[identity profile] peristaltor.livejournal.com posting in [community profile] talkpolitics
When last I ranted I promised to share any "gems" I found in the 2012 Republican Party Platform. I don't like posting too often, but traipsing across this item just got my blood boiling. Let's read:

Restructuring the U.S. Postal Service for the Twenty-First Century

The dire financial circumstances of the Postal Service require dramatic restructuring. In a world of rapidly advancing telecommunications, mail delivery from the era of the Pony Express cannot long survive. We call on Congress to restructure the Service to ensure the continuance of its essential function of delivering mail while preparing for the downsizing made inevitable by the advance of internet communication. In light of the Postal Service’s seriously underfunded pension system, Congress should explore a greater role for private enterprise in appropriate aspects of the mail-processing system.

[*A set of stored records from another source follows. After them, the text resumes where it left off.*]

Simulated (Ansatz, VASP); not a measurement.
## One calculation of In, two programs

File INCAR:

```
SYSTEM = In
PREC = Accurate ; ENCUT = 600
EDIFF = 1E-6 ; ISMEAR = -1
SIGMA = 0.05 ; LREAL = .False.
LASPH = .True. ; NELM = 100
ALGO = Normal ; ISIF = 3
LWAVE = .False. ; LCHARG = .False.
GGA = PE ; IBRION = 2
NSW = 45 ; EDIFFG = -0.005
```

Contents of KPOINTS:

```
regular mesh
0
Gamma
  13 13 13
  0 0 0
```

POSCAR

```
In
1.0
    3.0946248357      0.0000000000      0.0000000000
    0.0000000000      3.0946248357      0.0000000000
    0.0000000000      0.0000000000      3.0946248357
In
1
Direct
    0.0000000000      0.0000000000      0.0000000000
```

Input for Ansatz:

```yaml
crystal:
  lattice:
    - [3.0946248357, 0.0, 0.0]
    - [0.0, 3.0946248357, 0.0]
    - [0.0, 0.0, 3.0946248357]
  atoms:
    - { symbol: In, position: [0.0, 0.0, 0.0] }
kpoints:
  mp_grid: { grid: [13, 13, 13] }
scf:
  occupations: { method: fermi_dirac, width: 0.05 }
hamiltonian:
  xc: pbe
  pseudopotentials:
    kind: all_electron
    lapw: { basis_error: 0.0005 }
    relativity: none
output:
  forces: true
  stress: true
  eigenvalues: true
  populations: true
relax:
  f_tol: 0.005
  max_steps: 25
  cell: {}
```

Let's take this bold paragraph bit by bit, shall we? The very first sentence notes "dire financial circumstances." How dire are these, we should ask. According to the New York Times, the agency is caught in a classic bind, with its revenues falling due to growing internet traffic taking over communications previously carried over letter, and "decades of contractual promises made to unionized workers, including no-layoff clauses, are increasing the post office’s costs."

Labor represents 80 percent of the agency’s expenses, compared with 53 percent at United Parcel Service and 32 percent at FedEx, its two biggest private competitors. Postal workers also receive more generous health benefits than most other federal employees.


Wow, this sounds serious, doesn't it? Shouldn't something be done?!? Why are we still using "mail delivery from the era of the Pony Express" anyway? Aren't we a modern people here in these United States?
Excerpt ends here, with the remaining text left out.